10
votes

I am trying to convert the following code to SSE/AVX:

float x1, x2, x3;
float a1[], a2[], a3[], b1[], b2[], b3[];
for (i=0; i < N; i++)
{
    if (x1 > a1[i] && x2 > a2[i] && x3 > a3[i] && x1 < b1[i] && x2 < b2[i] && x3 < b3[i])
    {
        // do something with i
    }
}

Here N is a small constant, let's say 8. The if(...) statement evaluates to false most of the time.

First attempt:

__m128 x; // x1, x2, x3, 0
__m128 a[N]; // packed a1[i], a2[i], a3[i], 0 
__m128 b[N]; // packed b1[i], b2[i], b3[i], 0

for (int i = 0; i < N; i++)
{
    __m128 gt_mask = _mm_cmpgt_ps(x, a[i]);
    __m128 lt_mask = _mm_cmplt_ps(x, b[i]);
    __m128 mask = _mm_and_ps(gt_mask, lt_mask);
    if (_mm_movemask_epi8 (_mm_castps_si128(mask)) == 0xfff0)
    {
        // do something with i
    }
}

This works, and is reasonably fast. The question is, is there be a more efficient way of doing this? In particular, if there is a register with results from SSE or AVX comparisons on floats (which put 0xffff or 0x0000 in that slot), how can the results of all the comparisons be (for example) and-ed or or-ed together, in general? Is PMOVMSKB (or the corresponding _mm_movemask intrinsic) the standard way to do this?

Also, how can AVX 256-bit registers be used instead of SSE in the code above?

EDIT:

Tested and benchmarked a version using VPTEST (from _mm_test* intrinsic) as suggested below.

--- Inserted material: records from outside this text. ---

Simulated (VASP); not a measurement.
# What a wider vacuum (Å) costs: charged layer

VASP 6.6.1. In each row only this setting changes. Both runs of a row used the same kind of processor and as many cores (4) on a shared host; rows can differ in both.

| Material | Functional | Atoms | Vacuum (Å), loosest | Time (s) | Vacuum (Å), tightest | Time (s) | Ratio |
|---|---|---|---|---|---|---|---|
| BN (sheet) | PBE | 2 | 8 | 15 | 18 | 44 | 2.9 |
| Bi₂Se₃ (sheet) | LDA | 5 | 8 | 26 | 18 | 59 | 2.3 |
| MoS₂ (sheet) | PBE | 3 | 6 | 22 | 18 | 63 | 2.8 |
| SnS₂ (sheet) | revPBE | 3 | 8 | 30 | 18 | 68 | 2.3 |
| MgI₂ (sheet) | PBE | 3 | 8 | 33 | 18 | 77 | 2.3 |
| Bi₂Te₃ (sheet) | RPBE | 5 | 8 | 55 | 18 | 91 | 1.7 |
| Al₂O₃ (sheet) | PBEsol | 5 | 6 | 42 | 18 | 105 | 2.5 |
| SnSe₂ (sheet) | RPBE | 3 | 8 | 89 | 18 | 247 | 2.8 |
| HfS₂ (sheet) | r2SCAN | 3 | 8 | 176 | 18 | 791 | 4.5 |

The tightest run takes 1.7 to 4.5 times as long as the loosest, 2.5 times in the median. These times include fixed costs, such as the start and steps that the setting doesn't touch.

__m128 x; // x1, x2, x3, 0
__m128 a[N]; // packed a1[i], a2[i], a3[i], 0
__m128 b[N]; // packed b1[i], b2[i], b3[i], 0
__m128i ref_mask = _mm_set_epi32(0xffff, 0xffff, 0xffff, 0x0000);

for (int i = 0; i < N; i++)
{
    __m128 gt_mask = _mm_cmpgt_ps(x, a[i]);
    __m128 lt_mask = _mm_cmplt_ps(x, b[i]);
    __m128 mask = _mm_and_ps(gt_mask, lt_mask);
    if (_mm_testc_si128(_mm_castps_si128(mask), ref_mask))
    {
        // do stuff with i
    }
}

This also works, and is fast. Benchmarking this (Intel i7-2630QM, Windows 7, cygwin 1.7, cygwin gcc 4.5.3 or mingw x86_64 gcc 4.5.3, N=8) shows this to be identical speed to the code above (within less than 0.1%) on 64bit. Either version of the inner loop runs in about 6.8 clocks average on data which is all in cache and for which the comparison returns always false.

Interestingly, on 32bit, the _mm_test version runs about 10% slower. It turns out that the compiler spills the masks after loop unrolling and has to re-read them back; this is probably unnecessary and can be avoided in hand-coded assembly.

Which method to choose? It seems that there is no compelling reason to prefer VPTEST over VMOVMSKPS. Actually, there is a slight reason to prefer VMOVMSKPS, namely it frees up a xmm register which would otherwise be taken up by the mask.

2

2 Answers

12
votes

If you're working with floats, you generally want to use MOVMSKPS (and the corresponding AVX instruction VMOVMSKPS) instead of PMOVMSKB.

That aside, yes, this is one standard way of doing this; you can also use PTEST (VPTEST) to directly update the condition flags based on the result of an SSE or AVX AND or ANDNOT.

2
votes

To address your editted version:

If you're going to directly branch on the result of PTEST, it's faster to use it than to MOVMSKPS to a GP reg, and then do a TEST on that to set the flags for a branch instruction. On AMD CPUs, moving data between vector and integer domains is very slow (5 to 10 cycle latency, depending on the CPU model).

As far as needing an extra register for PTEST, you often don't. You can use the same value as both args, like with the regular non-vector TEST instruction. (Testing foo & foo is the same as testing foo).

In your case, you do need to check that all the vector elements are set. If you reversed the comparison, and then OR the result together (so you're testing !(x1 < a1[i]) || !(x2 < a2[i]) || ...) you'd have vectors you needed to test for all zero, rather than for all ones. But dealing with the low element is still problematic. If you needed to save a register to avoid needing a vector mask for PTEST / VTESTPS, you could right-shift the vector by 4 bytes before doing a PTEST and branching on it being all-zero.

AVX introduced VTESTPS, which I guess avoids the possible float -> int bypass delay. If you used any int-domain instructions to generate inputs for a test, though, you might as well use (V)PTEST. (I know you were using intrinsics, but they're a pain to type and look at compared to mnemonics.)